Perhaps one of the most misinterpreted passages in all of Scripture is 1 Peter 4:8: “Above all, love each other deeply, because love covers over a multitude of sins.” At first glance, we may think Peter is suggesting love cancels out certain offenses; however, when we dissect the text, we find love, in this context, is a covering, more specifically…an opportunity for us to confront3, forgive, and press on in love-soaked honesty.

How does this apply to a fear of rejection? Well, for starters, the opposite of love is fear (not hate). Furthermore, love must speak truth (Ephesians 4:15) and requires action with respect to sin. Thus, if we value honesty as the first step of love4 and recognize fear as a reciprocating response, then we’ll realize how a) a fear of rejection numbs us to what we were created for5   and b) the absence of fear is not the endgame, but rather the beginning!

In other words, if you want to move on the right way, but are still burdened by a fear of rejection, don’t just recognize and renounce it. Rather, take the next step and ask God specifically how He wants you to replace it!

‘Cause when you do, you’ll not only discover a new commitment to communicate the truth in love, but also unlock a stronger fear of Him6.   

Footnotes

1) Note: Initially, I had planned to write this piece on the fears of rejection and mediocrity; however, I’ve since decided to split this up into two parts, with today’s discussion focusing on the fear of rejection and next week’s feature on the fear of mediocrity.

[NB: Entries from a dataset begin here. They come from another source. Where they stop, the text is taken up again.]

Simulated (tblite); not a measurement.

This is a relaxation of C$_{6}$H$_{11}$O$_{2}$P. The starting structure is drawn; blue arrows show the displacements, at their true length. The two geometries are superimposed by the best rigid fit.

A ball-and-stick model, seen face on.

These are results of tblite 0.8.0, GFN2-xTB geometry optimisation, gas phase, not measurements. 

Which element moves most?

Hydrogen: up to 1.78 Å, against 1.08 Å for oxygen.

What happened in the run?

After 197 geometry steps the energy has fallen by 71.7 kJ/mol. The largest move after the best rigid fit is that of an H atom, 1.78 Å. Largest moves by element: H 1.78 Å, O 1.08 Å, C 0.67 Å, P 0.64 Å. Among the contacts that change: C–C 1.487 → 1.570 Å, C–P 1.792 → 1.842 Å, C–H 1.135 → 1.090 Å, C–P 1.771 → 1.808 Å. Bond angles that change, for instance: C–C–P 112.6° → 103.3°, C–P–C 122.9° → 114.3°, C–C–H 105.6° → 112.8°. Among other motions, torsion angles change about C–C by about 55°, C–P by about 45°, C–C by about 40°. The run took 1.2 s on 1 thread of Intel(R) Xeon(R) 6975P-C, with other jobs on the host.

2) There’s basically two responses to fear: “Forget everything and run” or “Face everything and rise

3) …without taking offense

4) Inspired by Steve Fry’s sermon at The Gate Community Church on Sunday, May 31

5) Seriously…what sense does it make to forfeit even the potential for relational restoration and/or clarity in exchange for passive living, isolation, guilt, and dissatisfaction.

6) As honesty abounds, you’ll find a fear of rejection will confound.